It is always fascinating to look on how our rapid pace of change in life is changing even the smallest details of finding a new career. Among these changes are the realities facing career seekers that are looking to relocate or make themselves available to do so. I surely don’t claim to be an expert on all relocation details in all industries, but I am involved in at least 10 relocation placements per year and have been for many years. I have watched these become more difficult since the housing crisis so can draw some generalities about best practices.  It is important for career seekers to understand how to best market themselves if relocation is their reality. For that purpose, let’s define the two type of candidates seeking relocation and unpack some perceptions hiring managers have in both instances:


+ The first type of relocating candidate is one that seeks to relocate to a certain city for a specific purpose. Usually this is to get closer to family or their roots. In this case the candidate should ensure that they make it clear as to why they are seeking to move to that area.  In this instance, it should be noted on resumes exactly where the candidate is seeking to move. If a living location has already been determined in that city, it is appropriate to put that on the resume during submittal. Candidates should make sure they communicate their knowledge of the market they are moving to. More than ever, companies desire that candidates are very knowledgeable of local trends and demographics of the market they are hiring for so this knowledge is imperative for the relocating candidate to be able to communicate

+The other type of relocating candidate is one that seeks the best opportunity for the growth of their career and is willing to go most anywhere to do so. Most companies have become apprehensive to even interview these types of candidates, but if candidates in this category can market themselves correctly they can have a huge advantage in gaining great opportunity; however, without intentionality they will find themselves spinning their wheels. The best way for candidates in this category to gain traction with this strategy is to specify and take aim the top 3 companies they would want a career with, apply to a local area or an area with a vested interest if possible and then communicate their relocatability. In this instance the candidate is seen as more marketable.

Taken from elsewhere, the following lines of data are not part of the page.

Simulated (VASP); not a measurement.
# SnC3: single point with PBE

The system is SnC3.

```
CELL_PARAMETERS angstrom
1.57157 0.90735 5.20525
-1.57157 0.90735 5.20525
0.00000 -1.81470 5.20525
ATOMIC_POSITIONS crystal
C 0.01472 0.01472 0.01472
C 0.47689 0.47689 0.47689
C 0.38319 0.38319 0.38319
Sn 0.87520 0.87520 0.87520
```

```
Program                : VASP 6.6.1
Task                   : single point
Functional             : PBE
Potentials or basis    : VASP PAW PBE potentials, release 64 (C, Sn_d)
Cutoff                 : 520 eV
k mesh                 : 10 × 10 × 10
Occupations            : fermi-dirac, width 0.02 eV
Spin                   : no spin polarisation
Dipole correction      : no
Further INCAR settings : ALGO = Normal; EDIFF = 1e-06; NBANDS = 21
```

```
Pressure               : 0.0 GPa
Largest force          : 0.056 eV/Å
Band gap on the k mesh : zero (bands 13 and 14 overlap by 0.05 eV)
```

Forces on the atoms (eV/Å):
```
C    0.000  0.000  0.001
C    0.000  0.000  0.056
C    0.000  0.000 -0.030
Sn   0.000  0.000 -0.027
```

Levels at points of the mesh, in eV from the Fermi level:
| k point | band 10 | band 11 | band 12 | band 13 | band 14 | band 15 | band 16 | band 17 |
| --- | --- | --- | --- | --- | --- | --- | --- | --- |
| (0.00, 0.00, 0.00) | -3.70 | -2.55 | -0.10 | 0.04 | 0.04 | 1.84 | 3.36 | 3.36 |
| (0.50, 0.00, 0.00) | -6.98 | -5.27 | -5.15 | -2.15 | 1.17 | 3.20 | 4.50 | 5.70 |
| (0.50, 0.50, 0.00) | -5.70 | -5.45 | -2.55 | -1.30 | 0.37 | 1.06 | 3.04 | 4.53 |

Most importantly and relevant to both types of candidates, relocating candidates must have thought out their relocation strategy in depth. If a relocating candidate is not able to explain specifics of getting out of a lease, selling or renting a current home and family plans they will not convince a hiring manager that they are serious about a move.

Advancing in our career is important and relocation can certainly help, but without being conscious of relevant hiring trends candidates will not be moving forward. If I can draw one safe conclusion across all industries is that candidates that are seeking to relocate usually do not have a good blueprint to learn from to market themselves. Please chime in and share your experience whether you are a hiring manager, employer or candidate who has relocated. Together we can help those that are serious about growing their careers in a different geography.